DataStax delivers Glean and Unstructured integrations to AI platform at RAG++ event in NYC
Simplifying Data Ingestion to Improve Relevancy with Unstructured.io
Data preparation and ingestion is one of the biggest challenges when building a GenAI application. Developers are faced with converting massive amounts of existing data, in different formats, into a format suitable for use in retrieval-augmented generation (RAG). Often these documents are too large for embedding models to ingest and must be broken up into smaller segments or chunked.
To solve this problem Unstructured is now natively integrated with Langflow and Astra DB, simplifying complex configuration options and bringing the power of Unstructured ingestion pipelines to DataStax users. Developers can easily import multiple PDF files of any size, chunk those files, and using DataStax Vectorize, they can generate the vector embeddings for improved query relevancy.

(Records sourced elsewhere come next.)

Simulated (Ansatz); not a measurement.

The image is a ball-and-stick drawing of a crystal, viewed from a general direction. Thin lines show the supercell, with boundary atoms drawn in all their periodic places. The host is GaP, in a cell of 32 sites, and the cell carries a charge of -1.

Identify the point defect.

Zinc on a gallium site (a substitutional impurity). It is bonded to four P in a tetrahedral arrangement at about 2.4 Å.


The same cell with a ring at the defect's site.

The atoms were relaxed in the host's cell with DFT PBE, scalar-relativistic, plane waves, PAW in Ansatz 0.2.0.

This update adds support for more file types and streamlines data processing by bringing data preparation directly into the data loading process. Users can control chunk sizes to optimise semantic relevance and improve RAG performance. This leads to more relevant query results and better application resource utilisation.
“As developers move beyond the ideation and experimental phase that has characterised the past year or so, they’re looking to deploy GenAI applications into production with ease,” said Ed Anuff, Chief Product Officer at DataStax. “The DataStax AI PaaS offers users the ability to quickly build, iterate, and deploy applications with speed, at scale. It’s a field-proven platform that enables some of the largest global companies to leverage their data to power production-ready GenAI applications and deliver new internal and customer-facing experiences to the market.”
“Data preparation is a common issue for developers as they build their GenAI apps. They need to ingest, process, and chunk more data to ensure applications are delivering accurate, relevant query responses,” said Brian Raymond, CEO of Unstructured. “With our new, native integration with Langflow and Astra DB, we’re allowing AI developers to easily import and process unstructured data like PDFs, emails, and more. This enhanced capability sharpens query results and centralises unstructured data handling within DataStax’s AI PaaS.”
Enabling Seamless Access to Data with New Glean Integrations
DataStax will introduce a new integration that allows users to seamlessly connect their data stored in Astra DB with Glean. With this integration, Glean will be able to directly access and analyse data stored in Astra DB, enabling the platform to answer complex questions and provide relevant, accurate query responses.
Additionally, users will be able to leverage a new Glean Component for DataStax Langflow which enables developers to easily create Glean queries within a Langflow flow. Users can tap into Glean’s indexing capabilities to enrich the context of their operations and make more informed decisions based on real-time data insights.
The Glean integration is another example of the robust GenAI ecosystem being built into DataStax Langflow, which will provide developers the most diverse ecosystem of integration partners via its AI PaaS.
Driving Agility in GenAI Application Development with the Langflow API
DataStax has further enhanced its AI PaaS with the free public preview of the DataStax Langflow API. The Langflow API lets developers build and host their GenAI application anywhere with a simple HTTP call to an API endpoint hosted by DataStax, providing a fast and easy path to production.
This simplifies and speeds up deployment by removing the overhead of self-hosting an application, and integrates with external applications to easily embed GenAI into existing projects. The API is accessible over HTTP, and Langflow includes JavaScript and Python code snippets that can be dropped into a developer’s application.
“DataStax Langflow makes developing AI apps easy,” said Arvind Jain, CEO of Glean. “Now with Glean built-in, developers can connect to all their important corporate data sources and build custom AI experiences that helps their company automate work with AI. DataStax plus Glean will enable both structured and unstructured data to feed AI workflows.”